The debt issue was centred on developed markets. In the G20’s largest developed economies, sovereign debt burdens are now at about 100% of GDP (compared to debt in emerging markets, which represent around 40% of GDP).

Australian Listed Property

The S&P/ASX 300 Property Accumulation Index was down 4.3% in May, outperforming the S&P/ASX 300 by 3.2% broader share market by 5.2%.

Retail (-1.3%) was the top performing sector. Industrial (-11.8%) reversed the previous two month s as the best performing sector, being the worst performing sector in May,  followed by Commercial (-5.9%).

The top performing trusts for the month were CFS Retail Property Trust (0.5%) and Commonwealth Property Office Fund (-0.5%). Both trusts outperformed in a risk averse market. Investors’ preferred Goodman Group benefited from continued confidence that domestic retail assets with low gearing.

The worst performing trusts for May were Charter Hall Group (-17.6%) and Ardent Leisure Group (-22.1%). Charter Hall Group underperformed as investor macro shocks made refinancing and attracting capital more challenging. Ardent Leisure Group’s third quarter update was below expectations.

Global Listed Property

The UBS Global Property Investors Index (hedged, $A) decreased by 5.9% over May, with Australia the top performing region, despite falling (-4.3%) followed by the USA and Canada (-5.2%). The worst performing regions were Japan (-8.2%) and Continental Europe (-7.1%).

In Japan, the price index for residential, commercial and industrial land in the six major cities in Japan was down 3.5% from six months earlier (as of March 31). However, this represented a slower pace of decline for the second straight semi-annual period, suggesting an improvement in real estate transactions in central metropolitan areas.

In the US, at the International Council of Shopping Centres convention in May, owners anticipated a return to modest growth in leasing and retail sales in 2010-2011. Regional mall operators and higher quality properties expressed the most optimism. This helped buoy the US market.

Australian Shares

The S&P/ASX 300 Accumulation Index fell 7.5% in May. Events in Europe had a negative flow on impact for the Australian market. Resources stocks were additionally unsettled by the government’s proposed introduction of a Resource Super Profits Tax.

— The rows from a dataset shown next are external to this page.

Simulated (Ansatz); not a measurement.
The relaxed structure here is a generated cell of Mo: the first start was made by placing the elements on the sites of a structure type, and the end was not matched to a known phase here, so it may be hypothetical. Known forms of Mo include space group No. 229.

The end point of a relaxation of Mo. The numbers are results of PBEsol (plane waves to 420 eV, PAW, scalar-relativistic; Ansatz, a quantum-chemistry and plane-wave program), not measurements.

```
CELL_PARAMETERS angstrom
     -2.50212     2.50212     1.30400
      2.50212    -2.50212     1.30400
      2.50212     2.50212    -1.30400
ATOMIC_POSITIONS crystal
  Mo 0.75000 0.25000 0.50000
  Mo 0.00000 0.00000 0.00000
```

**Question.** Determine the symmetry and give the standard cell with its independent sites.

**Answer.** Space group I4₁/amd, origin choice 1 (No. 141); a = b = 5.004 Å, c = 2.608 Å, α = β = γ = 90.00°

In addition, investors feared that China’s economic policy tightening could potentially impact on China’s growth prospects and consequently – commodity demand, adding to the negative sentiment towards the Resource sector.

Despite this, outperformers in May included resource tax targets BHP, RIO and Woodside. Gold stocks, large REITS (Westfield) and some defensives such as Consumer Staples and Healthcare also outperformed.

Some switching to ‘blue chip’ names within sectors appeared to be an outcome of the heightened risk aversion. However banks (ex ANZ) fell as GFC fears resurfaced and some trading updates were poorly received, as did Healthcare names Sonic and Primary (over difficulties recovering government funding cuts). Others that announced profit warnings (Spotless, Virgin) and steel, smaller resource names and contractors also suffered.

International Shares

Deepening concerns over Europe’s debt crisis caused widespread selling of equities in May. The MSCI World ex Australia index (hedged, $A) fell 7.9%.  Initial investor relief over the bailout package gave way to worries over how the region would navigate the difficult road to fiscal recovery for countries such as Greece and Spain.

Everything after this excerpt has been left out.